Speaking of sharp fisheye lenses, I have recently purchased one of the kind Precision Optics C4 – a 270° 4.9mm f/3.5 hyper-fisheye lens from our friends at Lens Rentals in the US. When pointed upwards, this lens will allow me to shoot full 360° VFX plates with incredible amount of sharpness. The lens measures discernible contrast at 250 lp/mm and is one of the sharpest lenses ever made, not just the widest!
Our new firmware, 5.1 already features an overlay for the C4 lens, which has been mapped onto the sensor.
How about colour fidelity?
One of the strongest features of the 9x7 digital cinema camera is in its ability to reproduce colours with unmatched fidelity and colour gamut.
Until now, cameras have been pre-programmed with a default linear colour profiles (IDTs) that determine the accuracy of all colours. They also relied on Colour Temperature as sole means to characterise the whole range of different light spectra and illuminants used to light our images. How inadequate?! How can one single number characterise a tungsten light, a daylight light, as well as fluoro light and all types of LED lights? We have been doing colour science wrong all this time!
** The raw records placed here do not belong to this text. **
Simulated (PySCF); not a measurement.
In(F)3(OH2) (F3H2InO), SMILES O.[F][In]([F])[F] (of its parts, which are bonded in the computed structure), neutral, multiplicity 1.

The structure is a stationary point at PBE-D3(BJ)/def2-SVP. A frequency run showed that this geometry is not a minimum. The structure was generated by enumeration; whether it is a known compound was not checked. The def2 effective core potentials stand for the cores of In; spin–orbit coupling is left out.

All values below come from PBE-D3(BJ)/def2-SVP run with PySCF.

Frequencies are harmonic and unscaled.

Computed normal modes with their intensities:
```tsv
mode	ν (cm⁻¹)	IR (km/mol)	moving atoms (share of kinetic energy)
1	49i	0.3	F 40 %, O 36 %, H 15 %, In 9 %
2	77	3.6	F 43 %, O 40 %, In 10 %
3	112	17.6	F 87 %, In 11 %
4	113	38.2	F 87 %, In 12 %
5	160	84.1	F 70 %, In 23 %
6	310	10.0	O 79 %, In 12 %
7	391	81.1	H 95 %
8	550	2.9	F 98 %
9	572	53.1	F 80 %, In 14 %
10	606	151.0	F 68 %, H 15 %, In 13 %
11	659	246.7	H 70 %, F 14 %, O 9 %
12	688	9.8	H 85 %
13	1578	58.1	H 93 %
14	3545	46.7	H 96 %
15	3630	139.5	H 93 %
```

Moreover, when we try to apply “correct colour temperature” in a process called chromatic adaptation, we often end up with inaccurate skin tones and other reflective colours. Such approach also significantly limits the accuracy of super-saturated colours, which are often clipped by being mapped outside the spectral locus. The accuracy of those super-saturated colours has been impossible to achieve not just because of limitations of single number chromatic adaptation, but also through means of a linear transforms (IDTs) commonly used in colour processing pipelines. These limitations let to workarounds, such as gamut compression, which do not fully solve the problem of super-saturated colour reproduction in digital cameras. The 9×7 provides the option to choose non-linear processing of super-saturated colours, while still retaining the smoothness, accuracy and tonalities of subtle colours, such as skin tones.
But, the feature that I’m most proud of, is what we call DSR – Direct Scene Referred workflow. Whilst the 9x7 still allows the legacy colour temperature and chromatic adaptation, it also offers something that should have been done from day one. Instead of having fixed IDT (Input device Transform) or camera colour profile, provided by camera vendor, we give an opportunity to the DOP or Colourist to create one on set. An IDT that is specific to the lighting conditions for each specific shot, scene or sequence. Every shot is colorimetric, meaning: it doesn’t require any colour correction as or chromatic adaptation. The colours are perfect “out of the gate”. This custom IDT is created in camera on set and embedded in every frame of every clip as metadata. As the colour is fully managed this colorimetric image is displayed in the camera on set, and preserved in dailies and, raw files are ready to edit and colour grade consistently as there is no need for time-consuming and often destructive colour correction process.
Loosely speaking, the camera stores thousands of numbers in substitution of a single number: the colour temperature. In such workflow colour temperature is completely irrelevant just as it is inadequate to properly characterise the entire light spectrum. The images, whether taken at sunrise, or under overcast, daylight, tungsten or LED illumination will be identical and ready to apply creative colour grade look consistently regardless what lighting they were shot with.
What about dynamic range?
Film-Like highlight control and extended dynamic range processing allows additional 2 ~ 4 stops of dynamic range as well as soft and smooth handling of overexposed areas, just like film emulsions used to reproduce highlights. There is no “hard clipping” or “ringing” often associated with digital images. The 9×7 Digital Cinema Camera produces natural-looking smooth highlights gradations whilst retaining full detail and chromaticity.
And, because 9×7 camera uses 16-bit linear uncompressed RAW, highlights are much smoother and well beyond what typical log encoding is able to retain. When measured, the 9x7 has as good or better dynamic range than most high-end digital cinema cameras.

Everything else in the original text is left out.